When nothing is enough, you give yourself permission to feel as if you are accomplishing much and winning according to the constructs of wealth and fame. Yet, we might actually be consigning ourselves to a narrow experience of the vast world. I wonder if the Christian tradition was right in claiming that the achievement of gaining the whole world will cause you to lose your life. Maybe it could be said that in choosing to have infinite accumulation, we are choosing to forego that which holds our soul. It takes humility, strength, and fortitude to acknowledge your limits and compromise desirable things that aren’t all achievable in the constraint of your life. It takes even more to set those aside so that you might be buried with a small, weathered, yet well-lived life.

I have yet to meet someone who was wildly successful by our cultural economic standards and felt satisfied.

I have yet to meet someone who accomplished and juggled everything under the sun and proudly proclaimed it was worth it.

I have met folks who did these things, who accomplished the never-ending feat of procuring it all, and mourned that they never enjoyed the fruit.

I have met folks who experienced the world in unadulterated individual freedom, disconnected from every source of life, and concluded that it was all akin to vapor.

I’ve met people who walked away burnt out, empty, and yearning to have it all back.

I’ve also met the wise simpleton of primitive affluence who was content with enough — who held life well, enjoyed the connection within the lack of accumulation, embraced their finitude and, therefore, their life.


The Remarkable Deal We Won’t’ Surrender

Is an alternative to our modern conception of work possible? In short, I don’t think so. Yes, extrinsic work disconnects us from ourselves, each other, and the places we are, but the pursuit of individual attainment — while not providing much in the way of meaningful ends or even a meaningful journey — provides too much to let it go.
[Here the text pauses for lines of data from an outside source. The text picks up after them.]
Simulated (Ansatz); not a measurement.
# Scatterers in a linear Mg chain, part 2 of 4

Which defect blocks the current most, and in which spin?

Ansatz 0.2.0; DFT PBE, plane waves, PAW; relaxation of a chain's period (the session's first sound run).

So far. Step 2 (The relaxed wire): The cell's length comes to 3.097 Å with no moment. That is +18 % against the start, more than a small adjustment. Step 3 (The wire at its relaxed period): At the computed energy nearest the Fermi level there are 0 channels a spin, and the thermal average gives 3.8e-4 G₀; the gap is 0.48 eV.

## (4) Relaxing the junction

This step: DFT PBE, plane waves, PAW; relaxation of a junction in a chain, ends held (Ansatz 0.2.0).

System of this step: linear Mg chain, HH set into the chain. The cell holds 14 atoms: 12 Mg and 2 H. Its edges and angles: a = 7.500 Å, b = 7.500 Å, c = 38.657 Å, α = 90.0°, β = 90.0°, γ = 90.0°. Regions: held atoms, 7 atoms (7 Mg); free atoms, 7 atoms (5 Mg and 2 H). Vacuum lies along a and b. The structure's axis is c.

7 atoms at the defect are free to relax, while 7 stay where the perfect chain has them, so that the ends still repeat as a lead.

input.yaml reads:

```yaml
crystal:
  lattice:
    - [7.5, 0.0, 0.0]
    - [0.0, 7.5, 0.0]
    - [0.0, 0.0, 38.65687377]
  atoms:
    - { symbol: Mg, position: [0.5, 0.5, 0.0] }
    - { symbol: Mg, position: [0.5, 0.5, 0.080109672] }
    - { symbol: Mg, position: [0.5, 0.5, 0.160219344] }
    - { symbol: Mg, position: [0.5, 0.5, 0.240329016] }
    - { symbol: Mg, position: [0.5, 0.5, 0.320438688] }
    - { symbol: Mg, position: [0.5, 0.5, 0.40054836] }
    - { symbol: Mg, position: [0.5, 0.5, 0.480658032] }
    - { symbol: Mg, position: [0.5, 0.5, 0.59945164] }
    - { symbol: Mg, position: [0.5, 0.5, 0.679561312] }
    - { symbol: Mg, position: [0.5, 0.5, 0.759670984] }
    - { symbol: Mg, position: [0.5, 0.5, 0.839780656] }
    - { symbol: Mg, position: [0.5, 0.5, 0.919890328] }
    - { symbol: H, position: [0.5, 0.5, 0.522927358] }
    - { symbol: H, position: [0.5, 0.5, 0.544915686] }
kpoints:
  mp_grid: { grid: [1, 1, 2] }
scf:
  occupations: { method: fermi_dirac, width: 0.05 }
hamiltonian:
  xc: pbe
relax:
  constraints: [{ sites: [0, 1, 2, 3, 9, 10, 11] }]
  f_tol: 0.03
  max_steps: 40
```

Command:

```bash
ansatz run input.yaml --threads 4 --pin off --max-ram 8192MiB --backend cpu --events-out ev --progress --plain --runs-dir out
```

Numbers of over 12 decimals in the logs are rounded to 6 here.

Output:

Just consider the amount of sociological interdependency necessary to buy a tomato from the store. From global trade to mechanized transportation and the swath of logistics to get and purchase that tomato, we are absolutely dependent on a social life that we desire and depend on. Do you like going to entertainment events, watching television, being able to drive to see family or friends, or having things like cell phones? In order for those things to exist, we need this kind of economy. We could improve the economic conditions to make it less shuddersome, but extrinsic work is necessary for this complicated package deal.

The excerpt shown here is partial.